Issue #136 / February 2021
I have been reading Tolstoy’s ‘The Gospel in Brief’ and wondered if you had read this short book. What does Christ mean to you? I hear his name mentioned in many of your songs, but thematically there is some ambiguity. Do you consider yourself a Christian?
ELLERY, RAMSBOTTOM, UK
Dear Ellery,
You are right to say that there is some ambiguity to my relationship with Christ, and I don’t consider myself a Christian — at least ‘most of time’, as Bob Dylan would say. Spiritual matters for me are always evolving, never static, and are energised by their mystery and uncertainty and attendant struggle.
However, this much I think is true. I believe that there is a unifying essentialness within all people — the spirit, the soul — and that this spirit is innocent and good and connected to the divine. Over that essential spirit of goodness we place, throughout our lives, mechanisms, strategies, agendas, defences, transgressions — layers of behaviour that collect and deepen, like Philip Larkin’s ‘coastal shelf’, and engulf that core of goodness, separating us from the divine nature of the world. Although I believe this, I find it extremely difficult to actually connect deeply with these invisible notions — the spirit and the soul.
Personally, I need to see the world through metaphors, symbols and images. It is through images that I can engage meaningfully with the world. The personalising of this invisible notion of the spirit is necessary for me to fully understand it. I find that using the word ‘Christ’ as the actualising symbol of the eternal goodness in all things extremely useful. The Christ in everything makes sense to me — I can see it — and helps me to act more compassionately within the world.

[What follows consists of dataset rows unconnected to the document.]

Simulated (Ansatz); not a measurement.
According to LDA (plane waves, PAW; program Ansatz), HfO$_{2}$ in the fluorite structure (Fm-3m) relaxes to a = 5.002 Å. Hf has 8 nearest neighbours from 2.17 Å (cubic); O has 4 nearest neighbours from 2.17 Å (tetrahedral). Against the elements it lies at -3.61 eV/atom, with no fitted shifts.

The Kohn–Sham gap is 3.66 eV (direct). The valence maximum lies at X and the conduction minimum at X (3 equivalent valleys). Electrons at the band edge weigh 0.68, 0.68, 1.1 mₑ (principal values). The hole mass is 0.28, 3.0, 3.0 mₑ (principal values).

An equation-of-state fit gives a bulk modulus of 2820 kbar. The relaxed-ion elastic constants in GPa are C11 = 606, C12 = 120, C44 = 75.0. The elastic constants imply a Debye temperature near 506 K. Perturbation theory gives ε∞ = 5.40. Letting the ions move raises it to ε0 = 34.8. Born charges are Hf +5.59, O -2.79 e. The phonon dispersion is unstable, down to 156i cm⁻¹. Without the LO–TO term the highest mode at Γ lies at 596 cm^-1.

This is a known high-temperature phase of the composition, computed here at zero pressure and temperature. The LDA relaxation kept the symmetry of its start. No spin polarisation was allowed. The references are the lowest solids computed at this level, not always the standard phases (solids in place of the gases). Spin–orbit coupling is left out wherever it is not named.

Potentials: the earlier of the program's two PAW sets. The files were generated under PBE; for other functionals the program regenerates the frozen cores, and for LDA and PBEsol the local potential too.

It feels to me that sometimes we practise a kind of conditional compassion and reserve our goodwill to those we think deserve it. To practise a form of universal compassion, I find it of considerable value to remember that our love is a lifeline thrown to that pure essentialness, the Christ deep within us, entombed, suffering and yearning for our assistance.
Acts of compassion, kindness and forgiveness can ignite this spirit of goodness within each other and within the world. Small acts of love reach down and bring succour to that animated spirit, the beseeching Christ, so in need of rehabilitation.